Categories Earnings

Under Armour paces past sales estimates in first quarter

The year 2017 had been awful for the athletic apparel and shoe maker Under Armour (UAA) as it struggled to survive the challenging retail environment in the US. The company that is acing its turnaround managed to beat sales estimates during its first quarter.

From start to finish, 2017 was terrible for the retailer. The company’s share during the year fell 50%. Under Armour was mostly criticized for missing on a huge opportunity, as it failed to notice the athletic apparel shift towards more fashionable outfits. This miss in trend was seen as a billion-dollar blunder made by the company as it only led to steeper declines in performance.
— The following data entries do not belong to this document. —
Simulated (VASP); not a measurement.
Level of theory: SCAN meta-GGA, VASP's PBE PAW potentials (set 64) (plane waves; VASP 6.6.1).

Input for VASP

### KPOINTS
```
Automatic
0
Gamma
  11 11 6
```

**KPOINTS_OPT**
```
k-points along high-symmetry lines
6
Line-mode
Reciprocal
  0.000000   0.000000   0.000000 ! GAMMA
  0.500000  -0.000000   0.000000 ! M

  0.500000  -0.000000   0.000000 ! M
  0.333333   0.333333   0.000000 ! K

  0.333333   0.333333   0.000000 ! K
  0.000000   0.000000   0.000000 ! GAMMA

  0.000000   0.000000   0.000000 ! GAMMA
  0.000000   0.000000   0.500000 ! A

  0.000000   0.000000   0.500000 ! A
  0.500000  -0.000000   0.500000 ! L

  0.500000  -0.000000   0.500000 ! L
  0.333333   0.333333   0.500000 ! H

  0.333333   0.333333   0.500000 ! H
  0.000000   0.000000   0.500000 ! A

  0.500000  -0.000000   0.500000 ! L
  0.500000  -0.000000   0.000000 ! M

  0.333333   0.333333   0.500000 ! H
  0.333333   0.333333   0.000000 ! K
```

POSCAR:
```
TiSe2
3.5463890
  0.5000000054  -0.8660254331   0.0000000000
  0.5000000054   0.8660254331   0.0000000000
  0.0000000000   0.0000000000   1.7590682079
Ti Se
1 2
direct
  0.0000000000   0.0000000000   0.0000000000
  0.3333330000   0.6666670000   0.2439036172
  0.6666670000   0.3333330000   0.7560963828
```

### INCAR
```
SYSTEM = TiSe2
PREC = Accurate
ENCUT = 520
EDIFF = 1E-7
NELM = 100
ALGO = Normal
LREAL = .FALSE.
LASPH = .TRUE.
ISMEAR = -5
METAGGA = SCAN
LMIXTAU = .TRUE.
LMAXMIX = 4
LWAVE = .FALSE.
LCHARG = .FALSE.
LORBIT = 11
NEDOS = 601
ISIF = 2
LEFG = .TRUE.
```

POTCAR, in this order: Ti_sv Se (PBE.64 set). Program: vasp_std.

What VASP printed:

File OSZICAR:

This year, so far, Under Armour’s shares went up 25% in the hope that the company will revive its sales. And it looks like the company is picking momentum as the company reported 6% growth in its revenue to $1.18 billion, topping analysts anticipation. This growth was mainly due to improvement in its international sales as well as growth within the apparel segment. Investors seemed pleased as the company shares went up 4% during the pre-market trading.

 

Under Armour Q1 2018 Earnings Snapshot

 

Under Armour’s target market was also one of its biggest problems, as the retailer lost most of the market share to its competitors Adidas and Nike (NKE). And to reverse the continuous decline in sales, the company even withdrew itself from smaller sports categories and focused mainly on its lucrative products. This helped Under Armour,  as it reported just 0.4% drop in its revenue in North America to $867 million. This marks a good improvement, considering the 4.5% decline in North American sales during 4Q 2017.

Despite the growth in revenue, the Baltimore-based company’s net loss widened to $30.2 million, or $0.07 per share. Restructuring charges of $37 million impacted the company’s earnings.  Excluding the charges, the company reported earnings of $1 million.

The company reiterates its outlook for the full year 2018. Revenue is expected to be up at a low single-digit percentage. Excluding the impact of the restructuring efforts, adjusted diluted earnings per share is expected to be in the range of $0.14 to $0.19.